First off, apologies for the delayed writing of this blog post. As will soon become clear, the entire race crew has been very worn out and short of sleep.
The past week has been very hectic for the team, to say the least. After assembling the majority of the car in the Autobay on campus, we set off for Monticello Motor Club on July 5th to compete in Formula Sun Grand Prix.
Right when we arrived at the racetrack on the 6th, we began finishing the car and getting it ready to race. Despite high tensions caused by the huge amount of work that needed to be completed together with the low amount of time it needed to be completed in, the team pulled through and accomplished many major tasks, such as installing and testing our electrical system and solar array, as well as making important modifications that the race officials requested, including designing and adding a support bar for driver protection to supplement the rollcage.
We had been going at it all day and night when finally, at 4:00AM in the Hampton Inn parking lot on Wednesday morning, our motor ran for the first time and our car was practically complete.
The next day, after tying up some loose ends, we started going through our scrutineering checks, which are sessions where the race officials inspect all aspects of our car. The scrutineering went well, other than that they noticed a large amount of flex in our composite rib structure between the front suspension mounts. When the car was rocked back and forth with the wheels in place, the composite rib structure caved in several millimeters. After talking to race officials and getting help from other teams, we decided on an appropriate way to reinforce the ribs so they would not bend, and added the reinforcement that night.
The last step before we would have been allowed to race was dynamic testing, which is when the car is driven through various situations, including a figure-8, u-turn, slalom, and emergency braking. On Thursday morning, with a brand-new car, we were going through these tests before the race day started. SC6 successfully passed all the other tests, but during our final test, the emergency brake test, it’s front suspension experienced a major failure.

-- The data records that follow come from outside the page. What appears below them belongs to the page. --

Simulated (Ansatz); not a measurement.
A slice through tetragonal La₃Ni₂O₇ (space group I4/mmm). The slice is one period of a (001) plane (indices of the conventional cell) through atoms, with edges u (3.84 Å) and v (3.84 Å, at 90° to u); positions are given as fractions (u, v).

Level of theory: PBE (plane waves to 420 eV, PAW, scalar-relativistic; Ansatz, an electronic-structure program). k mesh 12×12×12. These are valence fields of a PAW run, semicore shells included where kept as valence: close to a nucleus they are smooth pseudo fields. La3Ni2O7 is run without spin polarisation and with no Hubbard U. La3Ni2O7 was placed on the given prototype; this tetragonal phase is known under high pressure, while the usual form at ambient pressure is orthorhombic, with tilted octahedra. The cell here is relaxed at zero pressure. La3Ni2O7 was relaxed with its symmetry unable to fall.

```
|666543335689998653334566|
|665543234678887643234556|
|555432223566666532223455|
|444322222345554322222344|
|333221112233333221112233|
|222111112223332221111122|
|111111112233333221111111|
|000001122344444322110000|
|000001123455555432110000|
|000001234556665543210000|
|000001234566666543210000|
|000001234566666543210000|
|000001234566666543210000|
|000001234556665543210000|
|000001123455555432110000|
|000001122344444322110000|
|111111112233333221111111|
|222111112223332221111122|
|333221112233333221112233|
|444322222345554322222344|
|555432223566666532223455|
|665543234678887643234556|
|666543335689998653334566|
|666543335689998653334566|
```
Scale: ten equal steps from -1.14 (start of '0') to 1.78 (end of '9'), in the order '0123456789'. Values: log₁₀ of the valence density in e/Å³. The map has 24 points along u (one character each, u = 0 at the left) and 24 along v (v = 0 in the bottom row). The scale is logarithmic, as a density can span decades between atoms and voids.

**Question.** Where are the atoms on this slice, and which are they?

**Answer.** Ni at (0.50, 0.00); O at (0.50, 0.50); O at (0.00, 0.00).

In the braking test, the solar car must come to a complete stop from over 31mph with an average deceleration of greater than 4.72 m/s2. The moment when our driver, Jess, slammed on the brakes, the car dove to the front and the front wheels tilted off from center.
We ran to the car and found that the right composite rib had been torn apart by the force of the emergency brake maneuver. Such a composite failure is repairable, but the repairs are time-intensive and demand resources we couldn’t take on the road, so we knew this ended our race :(.
We determined two key factors that led to this. The first is that our suspension could have been designed to generate lesser forces to the body. Our suspension’s geometry made the wheels roll very efficiently and placed them where they needed to be located in the front fairings, but also made strong forces act on the frame it was attached to. The second is that our carbon fiber and Nomex structure was improperly supported. Our mounting system did not transfer force to our monocoque carbon frame correctly and although we took the properties of carbon fiber into account when designing it, more research needs to be done into creating a mounting system that takes full advantage of carbon fiber.
Although this incident was unfortunate and disappointing, it has given the team new focus. As we were walking back to the paddocks just moments after the car stopped, I overheard members calmly and earnestly discussing what the team needs to get done next school year and proposing plans for how to do it. The instant after an accident occurred, and improvement was being thought of right away! That took me completely by surprise, and is one of the things I will remember most about this week. Realizing I was part of an organization so resilient and so persistent that giving up wasn’t even considered for a moment was very eye-opening and incredibly motivating. Then again, that’s been the story of this whole week—through 3 or 4 hours of sleep a night, through an early power generator failure, through toolboxes falling on and destroying a section of solar array, through needing to make major structural changes on short notice and many other challenges, the team always kept it’s eye on the goal. Only once there was literally zero chance of success did the team pack up the trailer. I’m incredibly proud to be a part of this organization, broken car and all.
The team resolves to spend the rest of the summer learning about suspension design and composites, so we can better understand what went wrong. Then, once school starts in September, we will hit the ground running with a recruiting drive to gain new freshman brainpower, and get to work repairing and improving SC6 for our next race. SC6 was our first time using a carbon fiber monocoque frame, which is a technology that only the most advanced sportscars and racecars use. In fact, Lamborghini just unveiled their first ever production car with a partial carbon-fiber monocoque frame, the Aventador, last year. We could have stuck with familiar materials but chose to be on the cutting edge instead, and learned a lesson the hard way as a result. But, we will continue learning how to use today’s advanced materials—after all, they will be tomorrow’s everyday materials. And as always, we will keep our supporters and fans updated as we go.